Important

You are viewing the NeMo 2.0 documentation. This release introduces significant changes to the API and a new library, NeMo Run. We are currently porting all features from NeMo 1.0 to 2.0. For documentation on previous versions or features not yet available in 2.0, please refer to the NeMo 24.07 documentation.

Performance#

Traning Performace Results#

We measured the end to end training time of DreamFusions models on RTX-A6000-Ada and H100 cards, Using The following parameters:

Automated Mixed Precision (AMP) for FP16 computation.
The DreamFusion model was trained for 10,000 iterations, 2,000 iterations on the latent space and 8,000 iterations on the RGB space.
DreamFusion-DMTet was finetuned for 5,000 iterations.

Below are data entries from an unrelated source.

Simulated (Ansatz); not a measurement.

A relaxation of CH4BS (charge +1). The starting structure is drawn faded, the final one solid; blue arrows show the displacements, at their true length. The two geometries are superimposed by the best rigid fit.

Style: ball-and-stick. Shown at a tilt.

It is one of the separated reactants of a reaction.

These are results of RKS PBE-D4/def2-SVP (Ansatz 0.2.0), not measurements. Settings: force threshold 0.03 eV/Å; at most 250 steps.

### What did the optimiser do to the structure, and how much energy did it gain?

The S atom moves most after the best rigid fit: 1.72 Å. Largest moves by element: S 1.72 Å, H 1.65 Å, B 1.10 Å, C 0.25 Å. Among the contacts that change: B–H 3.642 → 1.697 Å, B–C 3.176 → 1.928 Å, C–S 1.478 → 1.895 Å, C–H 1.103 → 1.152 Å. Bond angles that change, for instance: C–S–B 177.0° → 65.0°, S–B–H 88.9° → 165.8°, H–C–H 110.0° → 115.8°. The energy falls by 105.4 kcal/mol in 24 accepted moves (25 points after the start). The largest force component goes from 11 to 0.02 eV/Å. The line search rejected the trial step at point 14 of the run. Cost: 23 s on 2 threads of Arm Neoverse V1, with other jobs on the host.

Please note that the code provides multiple backend for NeRF, stable diffusion and renderers that were not covered in this table.

Model	GPU Model	Num GPUs	Batch Size Per GPU	NeRF backend	Rendering backend	Stable Diffusion backend	Train time [sec]
DreamFusion	H100	1	1	TorchNGP	TorchNGP	NeMo	1327 (*)
DreamFusion	RTX A6000	1	1	TorchNGP	TorchNGP	NeMo	990
DreamFusion-DMTet	H100	1	1	TorchNGP	TorchNGP	NeMo	699 (*)
DreamFusion-DMTet	RTX A6000	1	1	TorchNGP	TorchNGP	NeMo	503

Note

There is a performance bug with UNet attention layers that is affecting H100 performance. This issue will be solved in an upcoming release.